I missed the call the third day I was away from it – the call to pay attention, the call to be grateful, the call to be together, the call that unites us.
I’d never visited a Muslim country before. Like many others of my nation, I held a one-dimensional view of a vast and ancient religion practiced more outside than inside our borders. I associated Islam with conflict. I heard reports of women’s inferior status within Muslim countries. I naively believed there was little to learn from these places.
Still, I’d traveled enough to realize the importance of experiencing somewhere you don’t truly understand, so when the opportunity came to travel to Morocco with a small group of writers, I packed my bags. We’d start in Fez, one of its oldest and holiest cities.
From the second floor window of my riad (an old family mansion converted into a guesthouse) I spot a worker standing in the garden below, away from the central courtyard and behind a row of tall orange trees. He is staring at a rug on the ground with a picture on it of a house? A temple? He is talking to himself. Is he trying to decide whether to buy this rug? It looks almost new. He stares at it for several minutes, and then drops to his knees and puts his head to the ground. Of course, I realize: he is praying, not for the first time feeling foolish at my cultural ignorance.
The call comes again later when we are gathering on a rooftop oasis for dinner. I look around to see what to do. None of the locals seem to behave differently or even notice. The lonely call filters through the trees of the courtyard, and bounces off the tan walls and uneven wooden beams that hold up the ancient infrastructure. It does not disturb anything.
We are invited to dinner at another restored riad in the oldest part of the medina. We navigate through several of the longest passageways where I can reach out and touch both walls on each side for blocks on end. As we pass through the markets, I notice only men are behind the stalls. They sell multi-colored bins of aromatic spices, hand-sewn clothes, freshly-made leather slippers, hammered copper pans, intricate weavings, and an infinite variety of offerings for everyday Moroccan life. They wish me bonjour from under their hoods. Women are not, however, invisible. They stand with their headscarves in doorways greeting their children as they return from school, or are out shopping, often arm-in-arm. They are on their way to the common bathhouse, they are in line to pick up the bread from the baker where they have left their dough to be cooked in a community oven. Most are friendly when asked for directions. Their headscarves and djellabas look comfortable, not “limiting” as I had imagined.

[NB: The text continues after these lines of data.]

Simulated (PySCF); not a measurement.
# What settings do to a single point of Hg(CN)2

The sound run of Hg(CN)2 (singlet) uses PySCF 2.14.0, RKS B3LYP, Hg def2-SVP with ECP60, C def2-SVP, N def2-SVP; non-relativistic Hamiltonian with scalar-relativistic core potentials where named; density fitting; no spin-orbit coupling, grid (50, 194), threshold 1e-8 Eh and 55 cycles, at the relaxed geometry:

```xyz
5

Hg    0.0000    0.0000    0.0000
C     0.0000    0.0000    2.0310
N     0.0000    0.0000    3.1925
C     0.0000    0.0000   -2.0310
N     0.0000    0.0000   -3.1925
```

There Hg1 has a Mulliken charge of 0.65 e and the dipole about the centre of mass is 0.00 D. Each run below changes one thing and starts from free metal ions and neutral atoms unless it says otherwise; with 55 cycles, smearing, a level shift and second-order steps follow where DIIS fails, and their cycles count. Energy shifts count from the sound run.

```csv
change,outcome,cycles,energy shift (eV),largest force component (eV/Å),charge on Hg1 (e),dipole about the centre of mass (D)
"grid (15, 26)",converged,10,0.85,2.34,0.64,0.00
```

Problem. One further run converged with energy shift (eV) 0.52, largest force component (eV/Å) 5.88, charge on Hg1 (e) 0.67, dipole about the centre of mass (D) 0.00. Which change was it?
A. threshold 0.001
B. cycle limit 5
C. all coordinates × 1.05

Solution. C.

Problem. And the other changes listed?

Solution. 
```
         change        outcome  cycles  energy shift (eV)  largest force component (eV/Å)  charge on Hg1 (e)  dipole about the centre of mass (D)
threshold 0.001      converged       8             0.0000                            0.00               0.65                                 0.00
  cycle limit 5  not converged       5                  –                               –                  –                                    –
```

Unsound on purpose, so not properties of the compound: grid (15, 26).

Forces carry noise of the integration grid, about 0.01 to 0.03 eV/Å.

When we at last arrive at the riad, we dine under the stars and a canopy of old orange trees. We listen to readings and tales of living in Morocco’s varied terrain of rolling hillsides, jagged peaks, vast deserts, and inviting beaches. Our hosts are an Australian couple who now raise a family in Fez at an age far past the traditional age when most people become parents.
“We never wanted a family before we came to Fez,” they tell us. “The life of Western families always seems to divide the attention of the parents between working and caring for their kids. In Morocco there is not this division. There is a cohesiveness to family life here that Western cultures seem to be missing.”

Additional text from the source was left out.